Step 1
It probably seems really strange, but some times I start out with measuring the legs, this happens to be one of these times. Generally I probably wouldn’t have posted this, however I figured I’d give it a shot since people have different methods of learning. This works really well if I’m sketching on lined paper, because it already has equally spaced lines. This comes in handy for me when I am doing gaited breeds, or breeds like the Friesian where the legs are abnormally long for the breed.

Something to note about my tutorials, I wont do an anatomical break down, but I draw what feels and looks right. If your looking for anatomy guidance, check the other tutorials listed on this site, google search, or pick up an anatomy book.

Step 2
I occasionally draw three or four lines through the horses body. The top line (back bone), center line (body line), knee line (alines the joints), and hoof line (bottom line). The body line give me an idea of where that center line is going to be. On either side of it the horse should be fairly equal. The bottom line is the ground.

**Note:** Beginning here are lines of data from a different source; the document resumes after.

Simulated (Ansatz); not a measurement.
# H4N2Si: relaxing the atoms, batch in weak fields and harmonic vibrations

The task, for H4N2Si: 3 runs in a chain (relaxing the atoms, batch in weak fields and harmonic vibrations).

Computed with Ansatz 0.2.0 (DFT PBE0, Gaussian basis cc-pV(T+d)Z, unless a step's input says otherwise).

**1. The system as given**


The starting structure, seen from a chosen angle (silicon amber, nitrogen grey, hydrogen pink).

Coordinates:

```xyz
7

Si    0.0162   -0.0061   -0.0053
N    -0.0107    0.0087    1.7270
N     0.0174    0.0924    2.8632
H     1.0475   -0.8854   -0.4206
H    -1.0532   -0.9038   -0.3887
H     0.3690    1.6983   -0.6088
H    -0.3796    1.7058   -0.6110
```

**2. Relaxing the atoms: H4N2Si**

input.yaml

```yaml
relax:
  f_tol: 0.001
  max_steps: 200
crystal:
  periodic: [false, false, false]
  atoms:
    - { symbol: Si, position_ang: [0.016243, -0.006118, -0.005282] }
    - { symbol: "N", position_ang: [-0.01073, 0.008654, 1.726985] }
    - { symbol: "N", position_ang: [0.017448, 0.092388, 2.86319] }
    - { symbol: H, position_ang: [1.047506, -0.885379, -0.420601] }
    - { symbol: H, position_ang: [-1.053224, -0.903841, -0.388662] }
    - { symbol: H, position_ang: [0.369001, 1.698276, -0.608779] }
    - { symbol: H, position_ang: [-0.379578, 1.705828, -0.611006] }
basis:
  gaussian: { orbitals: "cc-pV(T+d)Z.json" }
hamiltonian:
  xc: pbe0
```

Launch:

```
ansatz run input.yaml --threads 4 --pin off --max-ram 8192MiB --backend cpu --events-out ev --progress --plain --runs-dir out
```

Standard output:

Considering the breed and the position I am drawing, the horses back will be a bit more collected as opposed to stretched. This Tennessee Walking horse is obviously going to be foundation bred. Depending on the placement for your legs, the legs will be lines coming straight from the body. I dived them at the joints of the knee and the fetlock.

Step 3
Heads and necks are simple once you break down their shapes. A typical foundy walker will have a thick roman profile.

Step 4
Once you have your basic shapes down, you’ll have a better idea of what the ending result will look like. Here I have started to draw in the more detailed outline of the horse.

Step 5
Notice how the legs fall, and are proportionate to my original drawing.